In August 2006 Foster, Huurman and their partnership known as Baby IQ Language received a demand letter from The Brainy Baby Company, LLC alleging that Baby IQ Language was infringing on the company's trademark "BABY IQ". (Id., Ex. G at 113-14). In December 2006 Foster, Huurman and Baby IQ Language signed a settlement agreement to resolve the trademark claim. (Id., Ex. G at 108-12). Under the terms of the agreement, Baby IQ Language retained the right to market and sell its existing inventory of its "Learning Chinese and English Together" DVDs for one year and one day after the effective date of the settlement agreement. (Id., Ex. G at 108). Any DVDs distributed after the effective date of the agreement had to bear a disclaimer indicating that "BABY IQ" is a registered trademark of The Brainy Baby Company, LLC and that that company is not affiliated with the movie. (Id., Ex. G at 108-09). The agreement also required that Baby IQ Language abandon the use of its URL www.babyiqlanguage.com or redirect visitors from that site to another website with a URL that did not include the term "babyiq", and that it not renew the URL when it expired in October 2010. (Id., Ex. G at 109-10). Furthermore, any web sites or promotional materials used to advertise and market the "Learning Chinese and English Together" DVDs during the one-year period following the effective date of the agreement had to contain a disclaimer reflecting The Brainy Baby Company, LLC's claim to the trademark "BABY IQ" and the fact that The Brainy Baby Company was not affiliated with the movie. (Id., Ex. G at 109).

Early in 2007, Foster began the process of changing the name of the Baby IQ Language partnership to the Clever Elephant. (Id., Ex. G at 60-61). She obtained the domain name www.clever-elephant.com and used the website to market the existing inventory of the "Learning Chinese and English Together" DVDs pursuant to the terms of the settlement agreement with The Brainy Baby Company, LLC. (Id., Ex. G at 60, 115). The record suggests that there may have been a dispute between Huurman and Foster as to whether this name change reflected a dissolution of the Baby IQ Language partnership, or merely a re-naming of the partnership to comply with the terms of the settlement agreement. (See id., Ex. G at 61, 116).
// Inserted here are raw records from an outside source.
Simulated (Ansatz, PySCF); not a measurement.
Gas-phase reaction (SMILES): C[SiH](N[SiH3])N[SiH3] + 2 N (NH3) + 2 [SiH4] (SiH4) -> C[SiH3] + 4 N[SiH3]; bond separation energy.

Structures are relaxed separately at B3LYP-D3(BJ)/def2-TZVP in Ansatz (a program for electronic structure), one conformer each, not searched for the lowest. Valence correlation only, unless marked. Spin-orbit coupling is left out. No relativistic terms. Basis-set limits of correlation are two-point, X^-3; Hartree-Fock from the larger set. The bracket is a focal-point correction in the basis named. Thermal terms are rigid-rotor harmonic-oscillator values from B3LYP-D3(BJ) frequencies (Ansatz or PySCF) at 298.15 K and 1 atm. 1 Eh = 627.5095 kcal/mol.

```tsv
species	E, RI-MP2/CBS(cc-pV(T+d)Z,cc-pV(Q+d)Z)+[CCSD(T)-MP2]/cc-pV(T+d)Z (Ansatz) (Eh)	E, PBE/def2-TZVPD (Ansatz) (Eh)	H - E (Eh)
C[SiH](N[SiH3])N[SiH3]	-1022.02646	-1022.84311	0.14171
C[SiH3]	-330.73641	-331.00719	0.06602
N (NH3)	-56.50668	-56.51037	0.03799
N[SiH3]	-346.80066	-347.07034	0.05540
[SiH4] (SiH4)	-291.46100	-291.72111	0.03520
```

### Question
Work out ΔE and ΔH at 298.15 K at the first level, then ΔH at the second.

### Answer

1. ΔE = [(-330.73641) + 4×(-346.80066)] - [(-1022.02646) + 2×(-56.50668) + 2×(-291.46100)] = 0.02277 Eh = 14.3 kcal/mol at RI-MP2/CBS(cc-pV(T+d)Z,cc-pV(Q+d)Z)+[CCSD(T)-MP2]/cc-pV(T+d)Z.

Apparently on March 1, 2007 Foster sent an e-mail to Huurman expressing her belief that Huurman had granted or intended to grant her a license to use Huurman's intellectual property to further the Clever Elephant business, although that message is not included in the current record. (See id., Ex. G at 96). In response, Herb Detrick, Esq., an attorney whose firm "advises and represents Karen J. Huurman . . . in matters relating to her business affairs", sent Foster an e-mail dated March 2, 2007 to "correct [her] misunderstanding" about her right to use Huurman's intellectual property. (Id.).*fn7 The e-mail indicated that Huurman had not granted Foster any right to use her intellectual property or the name or likeness of her daughter except for the "very limited implied-atlaw license" necessary to sell the remaining inventory of the "Learning Chinese and English Together" DVDs pursuant to the terms of the settlement agreement with The Brainy Baby Company, LLC. (Id., Ex. G at 96). The e-mail further stated that Huurman had only agreed to be involved in business activity with Foster to the extent necessary to comply with the terms of the December 2006 settlement agreement. (Id.). The e-mail concluded with a disclaimer that it was not purporting to render legal advice and a suggestion that Foster seek the advice of independent legal counsel. (Id., Ex. G at 96-97).

Huurman followed up this message with a March 8, 2007 e-mail to Foster in which she addressed the possibility of future business dealings between the women. She indicated that she intended to concentrate on regaining her photography and videography clients to avoid "another year of making no money." (Id., Ex. G at 106). She also stated that she had told Foster previously that she would "not be doing anything for Clever Elephant" until Foster got "all [her] ducks in a row" but that when Foster was "ready" the women could "talk and figure out if we can do anything new together." (Id.). She also suggested that Foster get advice about setting up a business from an attorney, accountant or non-profit organization that provides free business advice. (Id.).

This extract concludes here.